Verizon Duo: Samsung Rogue and Intensity now available

Samsung and Verizon today announced the Rogue and Intensity, two full-QWERTY messaging phones available today in Verizon stores and online. Rogue will also "serve as the flagship phone for [Verizon's] new data pricing option," which frankly I'm still trying to wrap my head around. I'm always a little slow just after a three-day weekend.

Rogue is the headliner here and basically replaces the much-troubled Glyde at the top of VZW's featurephone line up. Well, I'd say it's vying for that top spot with LG's enV Touch, but you know how I feel about the LG. Mmm, sexy LG.

Kinda like a next-Gen Samsung Impression, Rogue features a 3.1" AMOLED resistive touch display, horizontal-slider QWERTY board, 3MP camera with flash, 3.5mm headphone jack, and Touch Wiz-ardry including lots of widgets, a few Verizon-specific apps, and a full HTML browser. Rogue can also serve as a bare bones mobile office with its support for corporate Email and MS Office/Adobe PDF document viewing. The price is pretty nice, too, at $99.99 after rebate with a two-year contract including one of those new data pricing options, whatever they are.

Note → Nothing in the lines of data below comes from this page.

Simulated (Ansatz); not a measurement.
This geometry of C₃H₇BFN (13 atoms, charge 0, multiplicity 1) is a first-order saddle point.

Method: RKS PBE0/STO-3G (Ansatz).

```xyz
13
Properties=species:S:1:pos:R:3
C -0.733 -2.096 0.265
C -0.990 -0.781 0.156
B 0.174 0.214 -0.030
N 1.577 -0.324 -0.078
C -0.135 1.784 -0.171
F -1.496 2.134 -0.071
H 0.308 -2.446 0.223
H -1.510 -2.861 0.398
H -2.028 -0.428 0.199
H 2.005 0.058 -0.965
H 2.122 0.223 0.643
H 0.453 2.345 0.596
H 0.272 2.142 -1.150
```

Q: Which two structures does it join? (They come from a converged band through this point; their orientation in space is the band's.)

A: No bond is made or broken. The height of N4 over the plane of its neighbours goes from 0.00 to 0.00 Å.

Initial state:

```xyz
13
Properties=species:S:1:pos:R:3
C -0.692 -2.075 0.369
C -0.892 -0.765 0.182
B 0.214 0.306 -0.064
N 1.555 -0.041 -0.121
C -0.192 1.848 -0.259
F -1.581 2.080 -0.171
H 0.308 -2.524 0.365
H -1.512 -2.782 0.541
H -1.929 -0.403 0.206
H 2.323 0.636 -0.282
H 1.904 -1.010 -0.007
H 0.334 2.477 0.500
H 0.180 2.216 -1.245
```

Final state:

Should Rogue prove too intense for you, you can pick up Intensity instead. Sorry, I can never resist the chance to poke fun at silly phone names. A mere $29.99 after rebate (though as I write this it's showing up as Free a/r on VZW's site) will get you this smaller, less fully featured, non-touchscreen QWERTY slider in your choice of Charcoal Grey or ... wait for it ... "Flamingo" Red, the latter being an online-only colorway. Intensity has a dialing pad and D-Pad on its front side, below that 2.1" non-touch display, and also packs a modest 1.3MP camera and Mobile Web and Email functionality.

Nice to see Verizon beefing up its messaging phone lineup just in time for Fall. Fingers crossed that Rogue fufills the promise that Glyde could never quite make good on, no matter how cute it was.

We'll get you some hands-on video and impressions of both devices just as soon as the UPS dude knocks on our door, phones in hand.